3
votes

I read this in a book:

If the DMA controller in a system functions at a maximum rate of 5 MHz and we still use 100 ns memory, the maximum transfer rate is 5 MHz because the DMA controller is slower than the memory. In many cases, the DMA controller slows the speed of the system when DMA transfers occur.

I thought the whole reason for a DMA controller is to speed things up, not slow things down. So how is it helpful if it slows things down? Why not make the DMA controller as fast as the memory?

2
When was this book written ? 1979 ?Paul R

2 Answers

5
votes

The whole idea of DMA controller is that it works in parallel with the processor. So the processor can queue a long IO operation to DMA controller and happily continue running code. Even though the DMA controller is slower it will only affect the IO operation, not the overall performance. This ie very important when interfacing with slow devices - if the processor had to work with them directly it would never have any other processing done. With DMA it queues that slow IO onto the DMA and the IO is done in parallel.

3
votes

There are two different "transfer rates" involved. In a well-designed system, the DMA controller must be able to interface with the address and data bus(es) at their normal operating rate. On the other hand, the time that it takes between operations may be much slower than the CPU instruction cycle, which means that it does not transfer data from a source address to a destination address at the same pace that the CPU would. Since almost all hardware devices attached to a system operate at a much slower pace, this is completely acceptable.

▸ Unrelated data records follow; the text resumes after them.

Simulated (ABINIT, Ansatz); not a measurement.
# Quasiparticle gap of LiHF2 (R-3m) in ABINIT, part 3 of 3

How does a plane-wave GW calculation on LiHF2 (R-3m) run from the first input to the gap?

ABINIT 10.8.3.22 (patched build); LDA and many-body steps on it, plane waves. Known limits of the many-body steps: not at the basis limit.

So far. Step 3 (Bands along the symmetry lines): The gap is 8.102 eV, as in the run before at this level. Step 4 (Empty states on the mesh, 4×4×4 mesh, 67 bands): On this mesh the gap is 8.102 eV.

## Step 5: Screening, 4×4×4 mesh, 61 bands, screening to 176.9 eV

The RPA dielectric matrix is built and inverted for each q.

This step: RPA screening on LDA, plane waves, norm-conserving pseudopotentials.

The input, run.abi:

The typical purpose of DMA is to offload the CPU from the mundane task of shoveling bytes from memory to I/O ports. Consider the normal I/O sequence in the middle of a transmission:
- get an interrupt from the port that it is ready for the next byte or word;
- perform interrupt handling, including stack operations and saving registers;
- pick up the pointers and counter from memory;
- load a data byte, store a data byte;
- increment both pointers and save them
- decrement the counter and save it; if zero, flag end of transmission;
- return-from-interrupt handling

With DMA in the system, the cpu spends a little more time up front programming the DMA controller, but then avoids all of the interrupts until the end of transmission. Of course, when the DMA accesses memory the CPU cannot; but typically the CPU is not accessing memory every instruction anyway (add, subtract, whatever, all takes place inside the CPU with no memory access). On average, then, each byte transfer should cost less than one memory cycle (allowing for the ones that don't interfere), rather than a full interrupt-handling operation.